Why didn’t more people sign false confessions that they were witches to save their lives?
Plenty of people did sign false confessions, in which they were required to name others that they saw with the Devil. But many other people could not bear to falsely accuse their friends, neighbors, and families, especially since the only way those people could clear their names would be by implicating more members of the community. Like John Proctor, some people in Salem preferred to die rather than sign something that they knew was a lie. These people may have had strong religious beliefs and felt God would damn them for lying, and they may also have realized that their reputation would be restored after the witch trials were over, even if they had lost their lives. At the same time, it’s not hard to understand why someone would sign a false confession. For some, it was easier to lie and say they were witches so that they could return to their lives and families. They may have thought that they could confess to falsely confessing and be forgiven at some future point.
What is Reverend Parris’s biggest concern?
Reverend Parris is most concerned with being highly regarded and treated well. He says to his niece, Abigail Williams: “I have fought here three long years to bend these stiff-necked people to me, and now, just now when some good respect is rising for me in the parish, you compromise my very character.” Parris is worried that his career in Salem as the town’s minister is in jeopardy because his daughter Betty, his maid Tituba, and his niece Abigail have seemingly practiced witchcraft. He is also concerned with getting paid sufficiently well and complains that he has not been provided with firewood. In response to Parris’s complaints, John Proctor observes, “Mr. Parris, you are the first minister ever did demand the deed to his house[.]”
What causes tension between John and Elizabeth Proctor?

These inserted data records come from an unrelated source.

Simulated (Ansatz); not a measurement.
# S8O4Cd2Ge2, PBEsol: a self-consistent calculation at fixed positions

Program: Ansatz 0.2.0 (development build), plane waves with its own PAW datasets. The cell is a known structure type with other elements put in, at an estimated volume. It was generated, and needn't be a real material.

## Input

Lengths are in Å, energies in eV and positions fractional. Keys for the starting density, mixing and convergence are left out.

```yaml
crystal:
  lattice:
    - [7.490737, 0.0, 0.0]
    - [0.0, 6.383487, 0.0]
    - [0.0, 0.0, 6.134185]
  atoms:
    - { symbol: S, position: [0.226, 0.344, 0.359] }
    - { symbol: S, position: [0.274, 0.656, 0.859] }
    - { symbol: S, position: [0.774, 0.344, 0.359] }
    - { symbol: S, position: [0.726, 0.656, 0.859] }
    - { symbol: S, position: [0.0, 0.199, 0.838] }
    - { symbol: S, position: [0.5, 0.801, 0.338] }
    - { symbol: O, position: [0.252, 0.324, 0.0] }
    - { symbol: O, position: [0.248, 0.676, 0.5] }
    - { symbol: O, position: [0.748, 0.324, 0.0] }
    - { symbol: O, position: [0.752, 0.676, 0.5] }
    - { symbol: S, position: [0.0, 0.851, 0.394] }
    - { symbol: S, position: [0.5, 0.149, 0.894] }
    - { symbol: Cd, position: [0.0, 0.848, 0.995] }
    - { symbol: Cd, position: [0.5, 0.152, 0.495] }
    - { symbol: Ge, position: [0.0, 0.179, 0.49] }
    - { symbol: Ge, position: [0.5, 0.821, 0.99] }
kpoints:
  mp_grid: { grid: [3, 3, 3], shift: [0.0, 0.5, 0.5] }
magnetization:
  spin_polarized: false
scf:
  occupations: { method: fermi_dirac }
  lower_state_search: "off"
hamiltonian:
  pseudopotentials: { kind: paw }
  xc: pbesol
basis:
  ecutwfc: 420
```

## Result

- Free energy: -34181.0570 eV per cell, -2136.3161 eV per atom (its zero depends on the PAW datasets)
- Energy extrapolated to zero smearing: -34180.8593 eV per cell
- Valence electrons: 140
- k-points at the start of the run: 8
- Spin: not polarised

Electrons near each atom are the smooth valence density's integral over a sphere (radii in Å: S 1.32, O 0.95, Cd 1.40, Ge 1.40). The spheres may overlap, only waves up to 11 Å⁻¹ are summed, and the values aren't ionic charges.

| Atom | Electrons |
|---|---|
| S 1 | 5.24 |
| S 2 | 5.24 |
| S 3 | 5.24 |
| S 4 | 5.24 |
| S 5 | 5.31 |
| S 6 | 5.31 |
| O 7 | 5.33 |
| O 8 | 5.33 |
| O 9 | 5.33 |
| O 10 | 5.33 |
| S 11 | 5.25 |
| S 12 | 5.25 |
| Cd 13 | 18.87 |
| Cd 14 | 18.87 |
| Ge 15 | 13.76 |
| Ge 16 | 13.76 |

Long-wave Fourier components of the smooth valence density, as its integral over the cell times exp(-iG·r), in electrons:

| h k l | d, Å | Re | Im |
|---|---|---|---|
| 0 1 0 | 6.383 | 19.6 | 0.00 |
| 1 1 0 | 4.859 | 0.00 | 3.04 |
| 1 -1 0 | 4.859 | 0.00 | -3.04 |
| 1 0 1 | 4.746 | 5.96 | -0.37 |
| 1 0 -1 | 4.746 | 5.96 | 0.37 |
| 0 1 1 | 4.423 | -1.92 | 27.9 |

John Proctor’s past infidelity with Abigail Williams causes continued tension between John and Elizabeth Proctor. John feels Elizabeth’s lingering suspicions and thinks she is not sufficiently forgiving. In a heated moment, John says to Elizabeth, “You forget nothin’ and forgive nothin’. Learn charity, woman.” But Elizabeth wants John to make sure that Abigail understands that there is no hope of John and Abigail being together ever again. Elizabeth believes that Abigail is holding onto a promise—spoken or unspoken—made between Abigail and John that would make Abigail want to have Elizabeth killed in order to take her place.
Why is Rebecca Nurse accused of witchcraft?
Rebecca Nurse is blamed for “the marvelous and supernatural murder of Goody Putnam’s babies.” A number of Mrs. Putnam’s babies have died, and she is looking for an explanation. She decides that Rebecca Nurse is responsible because Ruth, Mrs. Putnam’s daughter, “accused Rebecca’s spirit of ‘tempting her to iniquity.’” The Putnam family may also be looking to punish Rebecca Nurse because of a land dispute they have with her husband, Francis.
Why is Elizabeth Proctor accused of witchcraft?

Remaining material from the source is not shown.